To William Pearce
Philadelphia 16th[–17] March 1794
Your letter of the 11th with its enclosures came to hand at the usual time;1 but not so as that, enquiry co[ul]d be made into the prices of linnen, & you to be informed, by the Post of tomorrow (this day being Sunday)—Go on therefore, until you hear further from me, to get linnen as fast as it can be worked up. The 11½ d. linnen is as good as any for the boys, girls & small people, who do little or no work.
I was affraid to make the interstices between the pieces of the treading floor of the new barn at Dogue run too open, lest the straw should work into them, & choke the passage of the grain to the lower floor; or to emit so much straw between them, to that floor, as to make the difficulty of cleaning the grain much greater. Avoiding these two evils, the floor can not be too open, provided the horses feet or legs are not endangered; & this is not likely to happen unless the pieces were so far apart as for the hoof to pass through, or turn. If the section, or part of a section which you have left an inch a part, is not apt to choke or pass too much straw through try another section at an inch and half & so on, section after section, until you hit the mark exactly; & then regulate all the sections accordingly. This had better be done whilst you have Wheat with wch to make the experiment: & without loss of time, as not only an immediate advantage is to be derived from the best distance the pieces can be placed asunder, but that I may know better how to order another.2
Let the drilled wheat have all the cultivation you can give it, with convenience, that the most that can, may be made of it.

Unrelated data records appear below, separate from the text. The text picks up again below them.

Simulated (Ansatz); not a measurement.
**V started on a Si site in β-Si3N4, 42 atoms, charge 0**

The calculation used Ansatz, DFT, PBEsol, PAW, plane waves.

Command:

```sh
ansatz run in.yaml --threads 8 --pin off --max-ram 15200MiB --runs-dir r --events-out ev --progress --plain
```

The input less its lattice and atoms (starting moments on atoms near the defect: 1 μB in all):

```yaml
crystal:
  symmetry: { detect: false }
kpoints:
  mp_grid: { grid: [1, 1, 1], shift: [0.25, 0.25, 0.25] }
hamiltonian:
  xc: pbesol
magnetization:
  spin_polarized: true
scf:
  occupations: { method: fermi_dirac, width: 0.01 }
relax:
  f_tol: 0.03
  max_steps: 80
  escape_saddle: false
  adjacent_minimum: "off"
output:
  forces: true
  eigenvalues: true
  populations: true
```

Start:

The Clover Seed, Furze & other articles, are on board the Sally Captn [ ] for Alexandria, the first Vessel that has offered since the breaking up of the frost. It is much to be regretted that the delay has been so great, but it was impossible to avoid it.3
I would not, by any means, have you sow the Eastern shore Oats—if these are what you depend upon Colo. Gilpin to get; because these, besides being almost as light as bran, are rarely, if ever, free from the Onion or wild garlick; with which my fields abound too much already, from this very cause. I had rather the ground intended for this Crop should receive Buck wheat, or any thing else; or indeed nothing, rather than be sown with such Oats as are generally brought to Alexandria from the Eastern shore of Virginia. It is possible you may get some Oats from Notley Young Esqr. near George Town. These will be good.4
I send you a few seeds of the Nankeen Cotton. let them be planted the first day of May in light & rich ground, well prepared—Put four Seeds in a hill.5 I am Your friend &ca
P.S. I have wrote Colo. Ball, & my Nephew Mr Robert Lewis, that they are welcome to send a Mare or two each, to either of the Jacks or the Horse.6
P.S. The Vessel is not yet gone which has my Seeds &ca on board; and as she has been going every day for ten days past, there is no saying when she will go. The Captn now says to morrow. He has promised to land them, if he can, as he passes Mount Vernon; if not they are to be landed at Colo. Gilpins Warehouse. the Captn has one Bill of Lading, and another goes by this days Post to Colo. Gilpin. The two small Kegs contain the French furse seeds—Nuts & Garden Seeds; the two last may be given to the Gardener; the other you & Butler will manage as you shall judge best.7
One of the Casks contains five bushls of Plaster of Paris, which try on some of the clover, to see the effect—at the rate of about 5 bushls to the acre—spread a breadth, & leave a breadth, alternately; to shew more clearly, if any, what effect it will have.8
ALS, ViMtvL; ALS (letterpress copy), DLC:GW.
1. The letter from Pearce of Tuesday, 11 March, has not been found. According to the post office schedule, if Pearce mailed this letter on Tuesday, GW should have received it on Thursday, but if Pearce did not post it until Thursday, GW would have received it on Saturday, 15 March (GW to Anthony Whitting, 2 Dec. 1792).
3. On the shipment of these and other items aboard the Sally, Capt. David Denike, see GW to Burgess Ball, this date. For additional items included in this shipment, see GW’s postscript to this letter.
4. In accordance with GW’s instructions, Pearce did not purchase oats from Alexandria merchant George Gilpin, but instead bought 30 bushels of oats at 3/ per bushel from Notley Young (3 April entry, Mount Vernon Accounts, 1794–1797 description begins Manuscript Mount Vernon Accounts, 6 Jan. 1794-19 Jan. 1797. Library of Congress, George Washington Papers. description ends ).
6. GW wrote “Turn over” at this point. GW had enclosed an advertisement for the stud services of his horse Traveller and his jacks Knight of Malta and Compound in his letters of this date to Burgess Ball and Robert Lewis, but he had neglected to include the offer of free service in his letter to Lewis.
7. The nuts and garden seeds were intended for head gardener John Christian Ehlers, while Pearce and James Butler, the overseer of the Mansion House farm, were to oversee the planting of the furze seed. On the shipment of these seeds and other items to the care of George Gilpin, see n.1 of GW to Burgess Ball, this date.
8. Plaster of paris, or calcined gypsum, can used as a fertilizer.